Ken Wright

Ken was exposed to fine wine in Kentucky while waiting tables to put himself through school. He soon left to study enology and viticulture at UC-Davis. Upon graduation he spent eight years at Ventana and Talbott in California’s central coast. In 1986, with his family and 10 barrels in tow, Ken moved to McMinnville and started Panther Creek Cellars. Twelve years later, he founded Ken Wright Cellars in downtown Carlton.

Over thirty years of winemaking have taught Ken a simple truth: source is everything. He must be right because he’s racked up over 130 90+ scores from Wine Spectator, with 30 of those 93 or better. He’s been profiled by every major (and many minor) wine publication and is widely recognized as one of Oregon’s most prominent winemakers.

Q&A with Ken Wright

Describe the “aha” moment when you first fell in love with wine.

When I was a young man I worked in a restaurant in Lexington, KY, a really great restaurant. But the wines weren’t selling and the owner was beside himself. We didn’t know how to sell them; we’d never tasted them. So we instituted a weekly tasting program, region by region, and the wine that did it for me was a Volnay Caillerets from Bouchard. 1971. It was riveting. You could hardly talk after tasting that. I’ve been telling people about this wine ever since. And then last year when I was in New York for the Spectator Experience we were having dinner at Daniel Boulud, and there it was. They had one bottle left; it had come from a private collector. It all came back to me in that moment. This is why we’re in this business.

Do you have a philosophy of winemaking you strive to share with others?

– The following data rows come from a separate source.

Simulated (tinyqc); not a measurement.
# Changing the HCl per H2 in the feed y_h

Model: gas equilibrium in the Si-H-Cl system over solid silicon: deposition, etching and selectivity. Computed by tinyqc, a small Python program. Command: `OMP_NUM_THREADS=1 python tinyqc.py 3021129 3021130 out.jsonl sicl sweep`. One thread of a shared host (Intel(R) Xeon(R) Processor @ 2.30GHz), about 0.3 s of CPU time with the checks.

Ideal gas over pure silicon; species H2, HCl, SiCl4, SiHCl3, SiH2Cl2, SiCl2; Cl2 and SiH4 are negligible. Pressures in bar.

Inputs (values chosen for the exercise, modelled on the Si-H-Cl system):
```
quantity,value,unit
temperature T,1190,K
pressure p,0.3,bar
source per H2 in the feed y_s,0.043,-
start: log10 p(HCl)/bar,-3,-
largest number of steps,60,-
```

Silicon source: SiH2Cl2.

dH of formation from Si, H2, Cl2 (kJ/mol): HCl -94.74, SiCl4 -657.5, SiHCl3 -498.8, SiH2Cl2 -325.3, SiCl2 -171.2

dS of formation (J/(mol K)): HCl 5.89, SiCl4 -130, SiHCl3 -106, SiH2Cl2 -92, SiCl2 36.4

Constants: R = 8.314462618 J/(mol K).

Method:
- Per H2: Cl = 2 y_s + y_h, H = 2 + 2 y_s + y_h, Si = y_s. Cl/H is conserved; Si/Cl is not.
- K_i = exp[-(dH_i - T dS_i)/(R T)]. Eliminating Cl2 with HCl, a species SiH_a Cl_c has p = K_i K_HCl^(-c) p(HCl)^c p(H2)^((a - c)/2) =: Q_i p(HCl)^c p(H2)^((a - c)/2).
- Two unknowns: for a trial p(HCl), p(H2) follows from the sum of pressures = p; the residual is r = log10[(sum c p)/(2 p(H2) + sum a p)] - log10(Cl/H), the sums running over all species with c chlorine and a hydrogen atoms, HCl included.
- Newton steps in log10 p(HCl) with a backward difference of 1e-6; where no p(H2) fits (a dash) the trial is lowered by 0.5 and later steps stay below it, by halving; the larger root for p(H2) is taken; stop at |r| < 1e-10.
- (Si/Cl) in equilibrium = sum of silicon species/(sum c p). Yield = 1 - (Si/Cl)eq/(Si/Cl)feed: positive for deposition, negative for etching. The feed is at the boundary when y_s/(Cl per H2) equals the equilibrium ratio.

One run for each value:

This business is relationship-driven, as all great things are. It’s powerful. We’ve worked with a lot of growers, many of them for 25 years or more, and what gets you through the cycles, the difficult periods, is the quality of the relationships you have. As long as you do exactly what you say you’re going to, as long as you follow through, it works out.

How has the perspective of time changed your approach to wine?

#1 People are not as important as farming. #2 You need to be aware. Every year something happens that you haven’t seen before and you have to react. There is no formula. #3 Don’t “fashion” the wines. Protect them at all costs but let them be what they are. Don’t chase what you think the public likes. Respect the place you’re in. Trust in the ability of the plant to connect us to that place.

What is the most overrated trend in wine today?

Every generation needs something to hang its hat on. Natural wine is such a thing. It’s stupid. There’s no there there. The most basic feature is that you’re not using sulfur. That’s the one thing they can point to. Pffft.

What new winemakers are you most excited about and why?

My son, Cody, is killing it with Purple Hands. The wines are beautiful. Some other folks I know, not new, not young, but younger than me . . . Josh Bergström, Adam Campbell of Elk Cove, Thibaut Morey of Domain Morey-Coffinet, Michael Bindi in the Macedon Ranges north of Melbourne, Blaire Walter of Felton Road.

If you weren’t a winemaker what would you be doing?

Snowboarding. There’s nothing else I do as well as winemaking so snowboarding is my answer. I’m not reckless but I like speed. I do like speed.

What led you to select Nomacorc PlantCorcs?

I was by far, by miles, the first to use Nomacorc. 2002. We did it to protect the investment we make in farming. Our approach is nutrition-based. It’s a Japanese method that we adopted 20 years ago. It’s WAY more expensive than organic, WAY more expensive than biodynamic. Because it requires real investigation. It’s not just a recipe.

These investments that we make, they’re so long term. You plant a vineyard, you care for it; it’s a huge black hole of labor and money. And then you wait. You wait for that moment in time when the root system is deep enough to engage with mother rock and you start to get all this detail in the wine — you’re getting connected to place in such a specific way. And to let a closure screw that up, that investment, my life, my company, everyone who’s given everything to nurture this vineyard and protect it in our cellar . . . to have a closure screw that up . . . it’s intolerable.

What, if anything, do you leave to chance in the cellar or in life?

Here I am 40 years into it and it’s shocking what I don’t know. It’s amazing what we don’t know. So we’re always experimenting. Every year we see things we haven’t seen before. At a certain point you realize that you’re not going to live long enough to see all the curveballs Mother Nature is going to throw you. Realizing that keeps you in the moment and on your toes so you don’t freak out. It gives you a better frame of reference.